A colleague told me about a student who missed class due to a claimed family illness or something like that. While the student was, supposedly, sick and out of town, he was, in fact, in town and tweeting about being drunk and the fun he was having. A student who I never met, but heard a lot about, once posted crazy rantings about the violence he would inflict on campus on Facebook, as a joke, only to find campus security at his door the next day. Now, in general, I tend to see such young people as hopelessly clueless and want, desperately, to ask them: have you lost your d#%& mind? But I also know of a graduate student who got fired from a student services job because she posted compromising photos of herself and her co-workers on facebook. That wasn’t an 18-year old, who we can somewhat dismiss for youthful foolishness; that was a graduate student somewhere in her late twenties. I could tell countless stories like this and have heard countless other stories from other folk. There is a kind of general discourse that this generation simply does not erect barriers to their private and public identities the way someone in my generation might— a post-civil rights baby, born in the early 70s, who grew up in the 80s. But the issues of private-vs-public as a generational marker and difference between myself and the foolishness I have described is too simple. I think there is more going on here and I think it has to do with my generation and those before me understanding, living in, or living immediately after what was a pretty explicit, surveillance culture. Clearly, young people’s digital presence is surveilled given how easily and quickly all of these folks got caught doing this mess. However, few seem to expect that surveillance will exist.

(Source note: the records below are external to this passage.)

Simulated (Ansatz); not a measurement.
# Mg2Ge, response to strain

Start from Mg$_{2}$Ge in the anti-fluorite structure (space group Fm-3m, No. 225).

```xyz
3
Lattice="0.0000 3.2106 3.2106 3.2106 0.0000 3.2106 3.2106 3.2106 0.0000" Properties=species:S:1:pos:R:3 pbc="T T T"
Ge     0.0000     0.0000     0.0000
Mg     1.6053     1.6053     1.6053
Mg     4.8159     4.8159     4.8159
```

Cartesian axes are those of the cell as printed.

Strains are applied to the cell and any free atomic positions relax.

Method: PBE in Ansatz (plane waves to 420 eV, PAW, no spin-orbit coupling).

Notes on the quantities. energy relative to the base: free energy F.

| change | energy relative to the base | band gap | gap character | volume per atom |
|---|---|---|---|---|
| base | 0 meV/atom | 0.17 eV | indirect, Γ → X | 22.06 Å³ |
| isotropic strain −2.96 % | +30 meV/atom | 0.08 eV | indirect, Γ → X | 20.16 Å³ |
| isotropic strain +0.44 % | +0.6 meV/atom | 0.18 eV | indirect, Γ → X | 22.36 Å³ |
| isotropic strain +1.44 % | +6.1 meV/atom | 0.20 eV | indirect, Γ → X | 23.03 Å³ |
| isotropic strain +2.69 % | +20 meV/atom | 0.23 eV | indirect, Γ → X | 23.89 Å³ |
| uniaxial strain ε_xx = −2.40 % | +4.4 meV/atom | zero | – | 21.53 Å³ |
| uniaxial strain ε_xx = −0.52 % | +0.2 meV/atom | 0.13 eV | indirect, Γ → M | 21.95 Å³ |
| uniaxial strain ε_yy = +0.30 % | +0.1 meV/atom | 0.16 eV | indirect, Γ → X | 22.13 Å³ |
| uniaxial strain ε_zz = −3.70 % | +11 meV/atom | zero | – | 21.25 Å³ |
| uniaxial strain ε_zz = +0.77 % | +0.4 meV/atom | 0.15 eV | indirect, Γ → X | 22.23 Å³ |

I get why privileged/elite/white youth might not think they are being surveilled. If you have been taught (even if only implicitly so) that you are at the center of the world and given a material reality to support that view, then why would you feel like you are not in complete control? But for racially, subordinated groups, what accounts for this lack of insight? This is where the embodied and inherited awareness of an explicit surveillance culture becomes a generational marker for me. When I was in college in 1991, Clay Carson, as just one example, had just published Malcolm X: The FBI File. At that time, there simply had not been a great deal of “serious” biographical and historical research on Malcolm, to quote from Carson. In 1978, when I was seven years old, the Freedom of Information Act (FOIA) made documents like Malcolm’s FBI file (file 100-399321) accessible, available even at many university research libraries. In 1987, the FBI also released the New York office file on Malcolm (file 105-8999) based on 1964 surveillance of Malcolm’s home phone. The point is: when Carson’s book was released, the energy on campus was palpable because the things we had really only heard rumors of in our communities were now collected in one book. I have owned many copies of the book since undergrad, but have never been able to keep it on a shelf given the many borrowings and non-returns. The book is as much a part of my youth as the Autobiography.
I learned of things like the FBI having files on Malcolm and every RADICAL from rap lyrics, everyday discourses of the people around me, and PBS’s 1987 broadcast of Eyes on the Prize. No one ever told me any of these things in school. I also knew what COINTELPRO was before anyone ever mentioned it in a college classroom. I knew that this was one helluva operation given the way it manifested the brutal murder of Fred Hampton in his bed, while his pregnant girlfriend, Deborah Johnson (Akua Njeri) was right there watching. Even wikipedia has photos of the bloody bed and of Hampton’s body being dragged out.
I could also see very clearly the black male students on campus, my friends, being followed by campus security and never traveling alone at night. Meanwhile, white male students would openly and defiantly do all manner of mischief with impunity. You do not need to tell me, now or before, that institutions patrol your body and your politics. So how have so many young people of color missed this point? How and why are young people from racially subordinated groups so confident that they are free online (or anywhere)? Where would such young people get such a notion when we STILL do not have the privilege that can afford the opportunity to go all over town, making a fool out of ourselves (like the white male students who I have described)? I don’t mean to denigrate young people here or even suggest they aren’t informed. Anyone would have been hard-pressed to label me as conscious when I was 18 or 19 years old. In fact, I am more critical of teachers/scholars who want to act like we can teach technological/digital tools neutrally outside of interrogations of current and historical patterns of structural racism. I only mean to suggest that many in this generation of college students have witnessed Black Freedom Struggles as commodified resistance given the changes in the organization of capital, media, and knowledge. They have not always experienced a lived history and everyday discourse of institutional surveillance and its violence. Many have certainly witnessed the patrolling/policing of their public spaces (i.e., via the NYPD for Walking While Black, Driving While Black, etc). But not enough understand that private spaces and social networks offer exactly the same kind of thing under structured racism and oppression, not in the way that generations before them did where every other dorm-room on my campus seemed to carry the same visual reminder that we were always being watched: the infamous poster of Malcolm looking out his window with a rifle in hand.
More importantly, I think that it is lethally dangerous for young people of color to imagine that they will be free in a digital empire. They can fight for and take their freedom (or, as Malcolm might say: swing up on some freedom), as Black people always have, but it will not be freely given. This will mean, in part, taking back the discourse on and dissemination of knowledge about Black Freedom Struggles so that it can be a practice… a literacy skills-set… and an ideology… rather than merely another object of academic analysis or a rhyming gimmick/jingle for McDonald’s or BET. Fighting for freedom in digital empire can, in the least, start there.